Derivative of ln(y)- Calculus Differentiation
What Is the Derivative of ln(y)?
The derivative of ln(y) with respect to x is (1/y) · dy/dx. That's it. There's no magic here.
You're applying the chain rule. The natural log function differentiates to 1/y, and then you multiply by the derivative of whatever's inside—which is y itself.
If you're differentiating ln(y) with respect to y directly, the answer is simply 1/y. But most calculus problems involve implicit differentiation, which means you're working with multiple variables.
Why the Chain Rule Matters Here
ln(y) isn't a simple function. The input to the logarithm is y, which itself changes with x. You can't just slap down 1/y and call it done.
The chain rule says:
d/dx[f(g(x))] = f'(g(x)) · g'(x)
For ln(y), treat the outer function as ln(u) where u = y. Then:
- Outer function: ln(u) → derivative is 1/u
- Inner function: y → derivative is dy/dx
- Multiply them: (1/y) · dy/dx
This is what most textbooks call implicit differentiation. You're not finding how ln(y) changes with y—you're finding how it changes with x when y itself is a function of x.
The Formula You Actually Need
Here's the clean version you should memorize:
| Function | Derivative | Condition |
|---|---|---|
| d/dx[ln(y)] | (1/y) · dy/dx | y is a function of x |
| d/dy[ln(y)] | 1/y | Taking derivative with respect to y |
| d/dx[ln(f(x))] | f'(x)/f(x) | f(x) is the inner function |
The third row is the most useful in practice. When you have ln(something), the derivative becomes (derivative of something) divided by (something itself).

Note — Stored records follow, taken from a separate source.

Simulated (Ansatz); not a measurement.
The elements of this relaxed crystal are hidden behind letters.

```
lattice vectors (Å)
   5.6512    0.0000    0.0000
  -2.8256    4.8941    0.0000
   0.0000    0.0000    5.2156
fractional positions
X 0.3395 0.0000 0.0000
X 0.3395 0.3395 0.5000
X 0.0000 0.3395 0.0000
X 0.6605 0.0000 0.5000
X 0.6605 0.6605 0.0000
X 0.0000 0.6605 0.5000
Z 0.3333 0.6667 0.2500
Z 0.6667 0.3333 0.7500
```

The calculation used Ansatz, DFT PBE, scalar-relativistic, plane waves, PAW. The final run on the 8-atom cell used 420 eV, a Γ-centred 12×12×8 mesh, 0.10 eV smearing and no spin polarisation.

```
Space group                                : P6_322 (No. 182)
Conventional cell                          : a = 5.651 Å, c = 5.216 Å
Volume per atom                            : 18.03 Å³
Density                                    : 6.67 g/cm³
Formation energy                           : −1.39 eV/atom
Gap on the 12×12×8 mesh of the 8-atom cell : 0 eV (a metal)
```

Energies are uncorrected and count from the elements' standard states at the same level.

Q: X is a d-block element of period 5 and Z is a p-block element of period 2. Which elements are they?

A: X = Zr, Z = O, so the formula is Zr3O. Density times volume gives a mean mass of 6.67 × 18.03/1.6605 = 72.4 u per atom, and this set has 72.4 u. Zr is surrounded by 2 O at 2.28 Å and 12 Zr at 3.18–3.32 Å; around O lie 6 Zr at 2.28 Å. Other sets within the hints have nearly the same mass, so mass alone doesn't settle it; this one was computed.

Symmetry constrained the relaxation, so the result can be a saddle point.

Step-by-Step: How to Actually Do This
Example 1: Basic Implicit Differentiation
Find d/dx[ln(y)] when y = x³ + 2x
Step 1: Apply the chain rule formula
d/dx[ln(y)] = (1/y) · dy/dx
Step 2: Find dy/dx
dy/dx = 3x² + 2
Step 3: Substitute
d/dx[ln(y)] = (1/(x³ + 2x)) · (3x² + 2)
Simplify if the problem asks for it.
Example 2: Solving for dy/dx
Given: ln(y) = x² + 3y
Find dy/dx.
Step 1: Differentiate both sides
(1/y) · dy/dx = 2x + 3 · dy/dx
Step 2: Collect dy/dx terms on one side
(1/y) · dy/dx - 3 · dy/dx = 2x
Step 3: Factor out dy/dx
dy/dx · (1/y - 3) = 2x
Step 4: Solve
dy/dx = 2x / (1/y - 3) = 2xy / (1 - 3y)
That's your answer. No motivational quotes about persistence.
Common Mistakes That Will Cost You Points
- Forgetting the chain rule entirely. Some students write d/dx[ln(y)] = 1/y. Wrong. That's only correct when differentiating with respect to y.
- Dropping the dy/dx term. If y is a function of x, you must track how y changes with x.
- Not simplifying. Leaving answers as (1/y)·dy/dx when you've already defined dy/dx is lazy. Substitute or solve.
- Domain errors. ln(y) is only defined for y > 0. If your answer gives y ≤ 0, something went wrong.
Quick Reference Table
| Function | Derivative |
|---|---|
| ln(x) | 1/x |
| ln(f(x)) | f'(x)/f(x) |
| ln(y) where y = g(x) | g'(x)/g(x) |
| e^ln(y) | y (simplifies completely) |
| ln(e^x) | 1 (simplifies to x, derivative is 1) |
When You'll Actually Use This
Logarithmic differentiation shows up in:
- Finding derivatives of products with many factors like x⁵(x+1)⁴/(x-2)³
- Calculus problems involving exponential growth and decay
- Economics problems with elasticities
- Any situation where the variable appears both as a base and exponent
For products and quotients with mixed exponents, take ln of both sides first, differentiate, then solve. It turns complicated quotient rules into simple addition and subtraction.
Bottom Line
The derivative of ln(y) with respect to x is (1/y) · dy/dx. Apply the chain rule. Track your inner derivative. Don't forget that y is a function of x unless told otherwise.
That's the whole thing. No more to memorize.